All of which makes risible U.S. officials’ continued emphasis that there is no direct American coordination with Iran or its proxies. Gen. James Terry, the U.S. commander of the coalition, claims that the “ongoing Iraqi and coalition air strikes are setting the conditions for offensive action to be conducted by Iraqi forces currently surrounding Tikrit. Iraqi security forces supported by the coalition will continue to gain territory.”

One of the authors personally witnessed in Baghdad how the IRGC targets make their way into the U.S. targeting queue. Shiite militia commanders pass Quds Force-selected targets to Badr-affiliated Iraqi Security Force commanders on the ground (many of whom are, in fact, agents of the militias), who then pass them on as legitimate targets to Iraq’s Defense Ministry representatives in the Joint Operations Centers where U.S. advisors then put those targets into a queue for aerial sorties. This is the pattern of target development that U.S. forces tried to stop during the American occupation of Iraq — when there was actually a military strategy for countering Iranian influence in the country.

But this nefarious chain of putting intelligence into action — and making the United States do the dirty work — has been resurrected. Soleimani knows it, al-Muhandis knows it, al-Amiri and his Badr agents in the Iraq Security Forces know it — so, too, should the Pentagon, whatever claims to the contrary it puts out. Iranian intelligence operatives are now America’s eyes on the ground.

What does this mean for Tikrit? The Islamic State will no doubt be flushed from the city or bombed to death eventually, but it will be a tactical loss for IS, not a strategic one. They’ll still have Mosul and most of Anbar province. The Institute for the Study of War’s Chris Harmer notes that this will have a direct bearing on bigger fights ahead. “These militiamen will say, ‘This is how badly we got beat up in Tikrit, who wants to volunteer to storm that castle in Mosul?’”
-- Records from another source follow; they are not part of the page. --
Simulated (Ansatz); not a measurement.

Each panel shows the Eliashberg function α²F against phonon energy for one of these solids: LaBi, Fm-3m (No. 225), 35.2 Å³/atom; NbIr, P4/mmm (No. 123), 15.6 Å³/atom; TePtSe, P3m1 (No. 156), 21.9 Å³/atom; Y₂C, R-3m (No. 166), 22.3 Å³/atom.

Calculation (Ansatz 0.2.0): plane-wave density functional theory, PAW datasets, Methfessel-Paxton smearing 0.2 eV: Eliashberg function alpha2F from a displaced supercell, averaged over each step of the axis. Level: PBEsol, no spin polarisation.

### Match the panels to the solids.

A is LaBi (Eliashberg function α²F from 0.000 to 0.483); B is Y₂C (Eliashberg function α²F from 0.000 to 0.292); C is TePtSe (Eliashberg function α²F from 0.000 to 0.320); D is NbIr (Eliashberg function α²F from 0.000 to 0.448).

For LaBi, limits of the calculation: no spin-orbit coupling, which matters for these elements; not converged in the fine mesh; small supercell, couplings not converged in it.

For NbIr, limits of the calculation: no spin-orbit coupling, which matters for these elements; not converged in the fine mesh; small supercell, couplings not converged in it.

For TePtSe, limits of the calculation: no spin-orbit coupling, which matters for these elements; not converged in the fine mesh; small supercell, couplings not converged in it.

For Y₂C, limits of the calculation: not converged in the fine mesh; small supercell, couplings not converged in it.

Even if Iran’s proxies do end up massing on Mosul, they’ll remain the ultimate occupying force in post-Islamic State Tikrit. The Washington Post’s Loveday Morris tweeted on March 26 that Kataeb Hezbollah and Asaib Ahl al-Haq have now “suspended” their operations in the city, no doubt out of a desire to not appear to be coordinating with the hated United States. But once the Pentagon declares victory, the militias will no doubt try to hijack it and move right in to serve as the occupying force in Tikrit.

Despite reports on Thursday that three Shiite militias were “withdrawing” from operations in objection to U.S. airstrikes, now the news has come that they’ve called off their boycott, largely owing to another edict by Ayatollah Sistani. Even an alleged accidental hit by U.S. warplanes on Asaib Ahl al-Haq barely raised that militia’s pique, according to the New York Times. A Badr Corps representative also told the newspaper, “We haven’t retreated from our positions near Tikrit.” Still, others have indicated that they’re not going to let a good turn go unpunished and intend to strike at American soldiers in Iraq.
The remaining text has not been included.